Before its association with elevators and beige dinner parties, jazz was all about making people dance with a sense of rebellion, similar to what rock and hip-hop later became known for. Fifteen years since their first recording, Hypnotic Brass Ensemble still prove that safe doesn’t have to be an option as they graced the intimate Jazz Café post-May Day.
One by one, the Chicagoan 8-piece flittered onto the stage without huge commotion, suited and booted, in contrast to the more casual tees-and-jeans attire of Loud Noises, who opened for them with covers of mostly 2000s classics. These included a comical take on ‘It Wasn’t Me’, in which the lead saxophonist mimicked the brassy timbre of Shaggy’s delivery.
As the rest of the night would prove, the Ensemble were effortless in their approach as a welcoming, tight family unit, wishing everyone a good old time. They kicked off their set-list with bouncy hip-hop-flavoured tunes to set the general party scene. Although the audience were only slightly shuffling to what they heard at this point, by no means were they not entertained. A collective sense of concentration and respect for the band could be felt across the floor as they presented an authentic slice of Black American culture.
Their fourth song ‘Are They Really Your Friends’ added some soulful depth, being introduced with an important call to support independent artists, as the group shone light on guest supporting bandmates from across the world. ‘Party Started’ delivered by far the most rapturous applause, after the band engaged the now bustling crowd, who were well and truly enjoying the fruits of their labour in playful call-and-response sequences, surrounded by flashing and swirling disco lights.

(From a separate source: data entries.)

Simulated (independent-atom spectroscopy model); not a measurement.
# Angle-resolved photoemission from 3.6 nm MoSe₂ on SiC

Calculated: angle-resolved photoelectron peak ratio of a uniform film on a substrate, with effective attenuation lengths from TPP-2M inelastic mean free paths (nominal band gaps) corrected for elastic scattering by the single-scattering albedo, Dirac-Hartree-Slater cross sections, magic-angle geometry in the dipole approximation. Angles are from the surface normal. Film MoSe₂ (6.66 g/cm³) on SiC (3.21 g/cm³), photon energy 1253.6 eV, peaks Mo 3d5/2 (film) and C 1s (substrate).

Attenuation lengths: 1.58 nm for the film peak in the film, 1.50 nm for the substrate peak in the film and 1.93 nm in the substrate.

Before delving into a funky new song, which they had recently finished writing, the late great Prince (one of Hypnotic’s several prolific collaborators), James Brown and the Isley Brothers were referenced as a reminder of a long tradition the group follow. A wise Miles Davis quote (“Good music is good no matter what music it is”) was even paraphrased. Subsequently, it was hard not to be flooded with memories of another era as the remainder of the set was played, even if that era was before your time.
There was not one dull or awkward moment; each song playing an important role in the story the Ensemble wanted to tell. Whilst mostly a jazz/hip-hop amalgamation, aspects of rock ‘n’ roll, Latin and reggae could still be heard throughout the evening.
In the middle of the evening, the band said they hoped that by the end of their set the audience would crown them their favourite band. Well, for at least one night only, they could be confident their performance worked like a charm.